The invasion of Iraq was not, as Sir Menzies Campbell writes, "the biggest mistake since Suez" ("Have the lessons of Iraq really been learnt?", 17 February). Iraq was not a mistake – it was a crime, and one of aggression, considered by many as the most appalling it is possible to commit. It got the support of Parliament on the basis of lies told to Parliament by the then Prime Minister Blair.
There are many around the world who want the criminals involved brought before the International Court of Justice to answer for the million dead. Nor is it the worst such crime since Suez. It is immeasurably worse than Suez by virtue of the numbers dead, the ruination of a great and historic land, the alienation of a vast region and proud peoples.
Menzies Campbell makes a fair point about those who marched to stop the Iraq war in February 2003. The war was not stopped, but politicians' assumptions of automatic public support for wars were challenged and remain so. Even so, as Campbell must know, the politician's trade involves finding ways to do things that may appear to be unpopular. So while he says no government could go to war without securing a parliamentary vote in favour, in fact this is exactly what David Cameron has done in Mali by the simple device of not calling it a war.

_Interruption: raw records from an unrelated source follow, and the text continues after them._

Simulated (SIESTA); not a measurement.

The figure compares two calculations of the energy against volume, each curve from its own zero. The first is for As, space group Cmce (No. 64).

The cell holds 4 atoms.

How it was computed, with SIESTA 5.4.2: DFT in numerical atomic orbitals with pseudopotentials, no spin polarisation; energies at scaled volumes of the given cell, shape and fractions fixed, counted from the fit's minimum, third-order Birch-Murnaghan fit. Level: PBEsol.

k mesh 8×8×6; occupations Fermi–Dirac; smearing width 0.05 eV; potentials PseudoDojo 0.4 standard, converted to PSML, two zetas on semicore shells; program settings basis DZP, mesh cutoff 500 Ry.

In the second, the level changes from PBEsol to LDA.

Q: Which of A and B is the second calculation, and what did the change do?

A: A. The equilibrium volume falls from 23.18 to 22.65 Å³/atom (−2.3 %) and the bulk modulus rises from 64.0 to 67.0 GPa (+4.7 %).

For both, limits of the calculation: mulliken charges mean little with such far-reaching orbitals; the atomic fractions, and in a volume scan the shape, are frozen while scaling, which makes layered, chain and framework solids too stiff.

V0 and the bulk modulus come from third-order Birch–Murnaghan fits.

The Queen's Government is to introduce a "bedroom tax" on unoccupied bedrooms of those people supported by public money. The Queen and the Duke of Edinburgh receive some £12m of public money in property grants. It would be an interesting fact to know how many spare bedrooms the Queen and the Duke have in their five palaces, and how this Government will recover the amount due on these unoccupied bedrooms.
Gilfach Goch, Porth, Glamorgan
You report that Lady Judge has been drafted in to help "assure the residents of Fukushima that its reactors are safe" by Tepco, owner of the nuclear plant that exploded on 11 March 2011 after the earthquake and tsunami hit the nation's north-eastern coastline ("Japan's smart nuclear weapon", Business, 17 February). Despite being a former chairwoman of the UK Atomic Energy Authority, Lady Judge is a business lawyer, not a nuclear expert. She is an unreconstructed atomic advocate, not an analyst, and as such cannot provide any credible reassurance. If I were a Japanese citizen I would not be very sanguine about Lady Judge giving advice on nuclear safety in my country.
Dr David Lowry
It is good that the BBC is planning a programme about the late Delia Derbyshire ("BBC celebrates Doctor Who's musical genius", 17 February), who arranged the show's theme tune with such good effect. As the practice of cutting into this and other music, and credit lists, with someone rattling on about the next programme causes viewers and probably the composers and people on credit lists some annoyance, this should be one programme where the music is heard in full, or what is the point?
The Royal Borough of Kensington and Chelsea doesn't belong on your list of councils that failed to do any food sampling last year ("Public confidence drops as food goes untested", 17 February). In fact, 29 samples were taken for food standards, placing us in the top half of the London league table. The tests were in addition to 53 other food hygiene tests. The misunderstanding arose because we reported all tests as one total to the Food Standards Agency instead of in two categories.
Councillor Fiona Buxton
Cabinet member for Environmental Health
Royal Borough of Kensington and Chelsea
Why shouldn't people have to pay to get into the Tate galleries? ("Arts cuts so deep even the Tate is worried", 17 February). Many of us in the North object to subsidising so many London-based arts venues, especially when we don't have a single decent-sized art gallery or museum on our doorstep. What's more, many visitors to the Tate are foreign tourists, who at the very least should be made to pay admission charges.